Roundup: Conference call confidential

Over the weekend, Jen Gerson got a big scoop for Maclean’s, which was the first of the two Ontario Progressive Conservative caucus conference calls that eventually led to Patrick Brown’s resignation. (If you haven’t read the piece, do so now because I’m going to spoil it a bit). When it turned out that Brown himself was listening in, along with some of his remaining staff, it turned into a bunch of pleading (and whinging) while those caucus members who were on the call (about 20 of the 28 in total) were united in the fact that Brown had to step down right away, or they were going to publicly call for it, and Brown kept insisting that for the sake of his dignity, he wanted to meet them all the following morning and resign afterward. None of the caucus were having this because they were already being blasted over social media, and by the time everyone from caucus could get to Toronto and meet the following day, it was going to be too late for the sake of the party’s image in the run up to an election.
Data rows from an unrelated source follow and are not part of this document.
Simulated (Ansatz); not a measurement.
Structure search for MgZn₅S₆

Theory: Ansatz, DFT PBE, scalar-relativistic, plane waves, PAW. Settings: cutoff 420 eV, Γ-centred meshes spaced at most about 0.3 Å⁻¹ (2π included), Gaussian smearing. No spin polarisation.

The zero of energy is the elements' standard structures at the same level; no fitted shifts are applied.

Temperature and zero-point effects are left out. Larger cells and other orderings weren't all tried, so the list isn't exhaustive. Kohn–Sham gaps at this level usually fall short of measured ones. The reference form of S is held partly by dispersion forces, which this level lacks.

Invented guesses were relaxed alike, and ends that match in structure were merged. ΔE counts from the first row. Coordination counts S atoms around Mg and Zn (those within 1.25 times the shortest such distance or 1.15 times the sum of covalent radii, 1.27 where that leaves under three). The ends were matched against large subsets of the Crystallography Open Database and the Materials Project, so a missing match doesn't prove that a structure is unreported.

This is an interesting point, but I think this is an instance where the credibility of allegations comes into play. While CTV did have to walk back on a couple of the details, the core allegations remain intact and as soon as they were published, reporters from various outlets began remarking that this was an open secret, and that they had all been working on their own stories about Brown but that CTV had beaten them to the punch. That most of Brown’s campaign staff immediately jumped ship also indicated that there was a certain credibility to the allegations – this had to be more than just “fake news” and baseless allegations designed to get him out of the way. That context matters in the wake of the social media discussion.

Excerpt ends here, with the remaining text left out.